Leavitt’s novel totally sneak-attacked me.  Lately, I’ve been much more interested in YA that features older protagonists, and reading about a high school freshman gave me some pause.  However, Leavitt’s strong writing, great characterization, and genuinely interesting premise kept me engaged, entertained, and unwilling to put the book down.  One of the strongest contemporary YA novels I’ve read recently, Sean Griswold’s Head doesn’t disappoint.

Told entirely from Payton’s point of view with excerpts of her focus-object journal interspersed between chapters, Leavitt manages to believably capture the voice and motivations of a teenage girl.  Payton is a good kid who loves her parents and her best friend, but she’s also a teenager: she’s a little selfish, totally stubborn, and unable to see the bigger picture when dealing with her own problems.  All of this could add up to Payton being really annoying, and yet in Leavitt’s hands, it doesn’t.  It just feels real.

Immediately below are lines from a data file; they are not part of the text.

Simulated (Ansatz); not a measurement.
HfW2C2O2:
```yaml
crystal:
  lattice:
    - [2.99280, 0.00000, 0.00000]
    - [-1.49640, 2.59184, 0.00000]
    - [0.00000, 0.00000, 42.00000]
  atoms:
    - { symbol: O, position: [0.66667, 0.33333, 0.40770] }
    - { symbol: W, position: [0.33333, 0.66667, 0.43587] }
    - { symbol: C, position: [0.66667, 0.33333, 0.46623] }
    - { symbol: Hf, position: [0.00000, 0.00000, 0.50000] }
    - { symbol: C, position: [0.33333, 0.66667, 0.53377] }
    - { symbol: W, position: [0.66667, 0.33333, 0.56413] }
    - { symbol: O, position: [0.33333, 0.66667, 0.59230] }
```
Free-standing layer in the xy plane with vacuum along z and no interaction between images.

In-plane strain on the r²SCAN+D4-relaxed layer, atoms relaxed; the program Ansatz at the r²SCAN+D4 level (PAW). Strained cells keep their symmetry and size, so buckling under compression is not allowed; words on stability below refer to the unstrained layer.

Although it broaches the subject of MS, this book is not an in-depth exploration of it.  Leavitt’s book is much more about exploring one girl’s reaction to her father’s illness as well as the exploration of how life goes on despite hiccups and changes.  There’s a little romance here, too, but it’s more of a sweet addition to the story than anything else.  Balancing humor and seriousness, this is one that I’d recommend to all contemporary YA fans.

Sean Griswold’s Head by Lindsey Leavitt.  Bloomsbury: 2011.  Library copy.